Also, "[photo name] by [creator] CC [license type and version number]" is not short when it comes to social media. ;-)

Clarifying that this is approved from Legal as long as the CC license is present, putting it in the title field is not a requirement. I was suggesting use of title as a way to avoid it being cut off, but it's approved as long as the information is present.

Not yet, I'm trying to apply what legal said and It's not easy, gave it a try last weekend and failed but it's WIP just slow.

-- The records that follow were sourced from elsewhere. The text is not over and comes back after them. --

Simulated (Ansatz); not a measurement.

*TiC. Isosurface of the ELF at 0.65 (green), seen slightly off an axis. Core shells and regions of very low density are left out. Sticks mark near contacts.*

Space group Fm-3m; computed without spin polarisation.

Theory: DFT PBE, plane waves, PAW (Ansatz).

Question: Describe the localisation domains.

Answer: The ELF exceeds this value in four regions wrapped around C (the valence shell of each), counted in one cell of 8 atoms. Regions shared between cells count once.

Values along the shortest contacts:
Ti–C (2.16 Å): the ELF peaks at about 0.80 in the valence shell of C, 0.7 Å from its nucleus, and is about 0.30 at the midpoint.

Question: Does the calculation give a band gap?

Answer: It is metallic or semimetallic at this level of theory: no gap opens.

I gave another try today and every way I tried it was impossible. This is outside of my knowledge. Also, It's really strange to me that showing data requires license info, even companies with strict rules on copyright don't do it on fully copyrighted images like Google (https://www.blog.google/topics/hardware/10-things-know-about-google-pixelbook-and-pixelbook-pen/), facebook (https://newsroom.fb.com/news/2017/10/celebrate-halloween-with-spook-tacular-features-from-facebook-and-messenger/ ), netflix (https://media.netflix.com/en/company-blog/what-netflixs-half-a-billion-cad-investment-in-canada-is-really-about), Airbnb (https://blog.atairbnb.com/team-and-travel-how-sharing-a-home-helps-this-company-bond/). All of these examples have og:image tag without any notice about the copyright in the description or title tags.
I remove myself as assignee of this task.

Thanks anyway, @Ladsgroup! Just to confirm and for the benefit of others who may pick up this task one day: Did your exploration include any of the options mentioned in T166752#3336898 (adding the image information to the beginning of the description, or adapting a watermarking plugin)?

Yes, That extension requires one watermark per blog not one watermark per blogpost, Also it only accepts images and not text.